The horror sparked outrage over the weekend, most of it overblown.

Unaware of the difference, newly-elected New York Rep. Alexandria Ocasio-Cortez compared the use of tear gas at the border to the use of lethal gas in the Holocaust. One killed six million Jews, the other temporarily aggravates the mucous membranes.


Equally uninformed, Sen. Brian Schatz wondered in a now-deleted tweet whether the use of tear gas was “consistent with the Conventions on Chemical Weapons?” This was a stupid question from the senior senator from Hawaii. Tear gas can be found in the armories of law enforcement agencies across the world. And pepper spray was routinely used at the border during the previous administration. But apparently non-lethal means of riot control constitute a violation of international law when a Republican is in the White House.

All of this outrage misses the point. Blame doesn’t belong with Border Patrol. They weren’t confronting a mob of toddlers. They were face-to-face with hundreds of adult migrants who chose to start chucking rocks. Officers responded with appropriate nonlethal force. The fact that children were caught in the crossfire isn’t a crime, unless the crime is child neglect or bad parenting by those who brought them to the scene.
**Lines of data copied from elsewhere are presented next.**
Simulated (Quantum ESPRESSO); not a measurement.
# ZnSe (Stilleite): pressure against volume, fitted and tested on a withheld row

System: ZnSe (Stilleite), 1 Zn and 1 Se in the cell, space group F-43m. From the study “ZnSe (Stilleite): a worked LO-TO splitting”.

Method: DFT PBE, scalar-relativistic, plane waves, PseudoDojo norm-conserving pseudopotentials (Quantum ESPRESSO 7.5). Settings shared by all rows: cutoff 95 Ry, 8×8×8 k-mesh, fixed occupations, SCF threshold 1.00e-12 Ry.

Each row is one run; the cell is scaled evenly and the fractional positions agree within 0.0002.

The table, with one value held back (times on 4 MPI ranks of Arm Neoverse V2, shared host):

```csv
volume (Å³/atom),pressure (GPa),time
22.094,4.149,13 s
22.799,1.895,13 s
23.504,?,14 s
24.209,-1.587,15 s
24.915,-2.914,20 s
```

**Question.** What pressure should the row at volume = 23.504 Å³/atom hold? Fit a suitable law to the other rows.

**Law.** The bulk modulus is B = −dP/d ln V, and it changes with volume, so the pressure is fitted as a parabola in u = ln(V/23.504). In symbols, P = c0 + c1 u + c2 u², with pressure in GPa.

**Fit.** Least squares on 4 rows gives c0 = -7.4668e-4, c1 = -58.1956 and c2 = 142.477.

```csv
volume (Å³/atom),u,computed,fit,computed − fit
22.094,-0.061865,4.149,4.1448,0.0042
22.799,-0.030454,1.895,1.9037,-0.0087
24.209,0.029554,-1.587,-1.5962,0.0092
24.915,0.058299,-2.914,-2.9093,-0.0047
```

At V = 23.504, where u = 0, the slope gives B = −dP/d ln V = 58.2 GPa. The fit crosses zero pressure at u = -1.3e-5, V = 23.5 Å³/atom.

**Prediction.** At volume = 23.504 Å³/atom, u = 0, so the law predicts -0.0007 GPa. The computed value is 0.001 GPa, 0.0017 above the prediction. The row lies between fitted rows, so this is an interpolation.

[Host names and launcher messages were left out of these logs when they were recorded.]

Anyone seeking asylum can apply for it at a port of entry. But these migrants chose not to do that. They rushed a barbed-wire fence in an attempt not only to break U.S. law, but to challenge the legitimacy of the government that enacted it. The mothers who brought their kids with them endangered their own children.

The presence of children wasn’t a coincidence, by the way. As the Washington Post reports, parents and smugglers are in the habit of using kids. For many years, their chances of entering the U.S. illegally and avoiding deportation were better if a toddler came along for the journey. Coyotes don’t have to guide migrants through a dangerous desert. So long as they have a kid with them, they could simply be delivered to U.S. immigration authorities. Smugglers even offered a discount if kids are part of the cargo. This is how the policy of taking in family units has generated an entirely new type of child abuse.

To be certain, the Border Patrol should take precautions and use force, including nonlethal force such as tear gas or pepper spray, as a last resort. And precautions should be taken against negligent parenting if possible. But law enforcement shouldn’t be demonized for doing their job, and Ocasio-Cortez should apologize for baselessly comparing them to Nazis.

And as a general rule, the best way to avoid this situation is for parents to leave children behind before heading off to riot.